Reading and Research
Ninth grade English students read a non-fiction books, such as Little Princes by Conor Grennan, A Long Way Gone by Ismael Beah, Enrique's Journey by Sonia Ensario, Nothing to Envy by Barbara Demick, Behind the Beautiful Forevers by Katherine Boo, The Underground Girls of Kabul by Jenny Nordberg, Daring to Drive by Manal Al-Sharif and A Hope More Powerful Than the Sea by Melissa Fleming. Students then did research on an issue related to the book and wrote a persuasive speech that identified a social problem and possible solutions. Students incorporated information from their research and created a bibliography. Teacher-librarians modeled effective research techniques and gave students feedback on their bibliographies and students revised them.
The Collapse of a Civilization
What does the collapse of a civilization and design thinking have in common? Global 1 students are learning why a civilization collapses by studying Jared Diamond's ideas presented in his book. Collapse: How Societies Choose to Fail or Succeed. Students are creating a Rube Goldberg machine that simulates how civilizations like the Easter Island, Angkor, Anasazi, and Norse Greenland collapsed. Students used design thinking to plan out the machine in order to demonstrate how the effects of one factor of collapse, like deforestation, could lead to another factor of collapse, starvation. After reading and thinking about the collapse of a specific civilization, students got to work designing their Rube Goldberg machines.
The machines are teaching tools used by students to explain why a certain civilization collapsed.

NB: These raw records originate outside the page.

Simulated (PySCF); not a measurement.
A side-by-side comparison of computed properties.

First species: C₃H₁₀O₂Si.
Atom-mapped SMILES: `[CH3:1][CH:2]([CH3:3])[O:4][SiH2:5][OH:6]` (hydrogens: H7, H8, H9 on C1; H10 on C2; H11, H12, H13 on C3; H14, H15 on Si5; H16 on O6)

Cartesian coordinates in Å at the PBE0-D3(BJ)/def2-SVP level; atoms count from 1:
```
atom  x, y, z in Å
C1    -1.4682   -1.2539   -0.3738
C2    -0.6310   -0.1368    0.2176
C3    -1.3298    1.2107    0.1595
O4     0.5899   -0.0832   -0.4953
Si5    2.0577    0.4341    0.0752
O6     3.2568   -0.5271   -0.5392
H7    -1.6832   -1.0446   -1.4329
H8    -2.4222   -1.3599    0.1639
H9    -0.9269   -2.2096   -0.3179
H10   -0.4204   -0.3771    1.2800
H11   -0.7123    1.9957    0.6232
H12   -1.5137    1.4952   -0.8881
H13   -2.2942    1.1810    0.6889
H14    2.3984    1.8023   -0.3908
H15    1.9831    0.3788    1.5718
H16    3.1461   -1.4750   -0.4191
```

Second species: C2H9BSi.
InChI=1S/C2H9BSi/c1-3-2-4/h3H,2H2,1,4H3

Junior English students saw a one-man play called Frederick Douglas: An American Slave by Daniel S. Campagna at the Kline Auditorium, which highlighted Douglas'writings and life. A copy of the play is available in the library. Students also participated in a panel discussion and saw an original version of Douglas' book, Life and Times of Frederick Douglas, printed in 1882 by the Park Publishing Company in Hartford, Connecticut.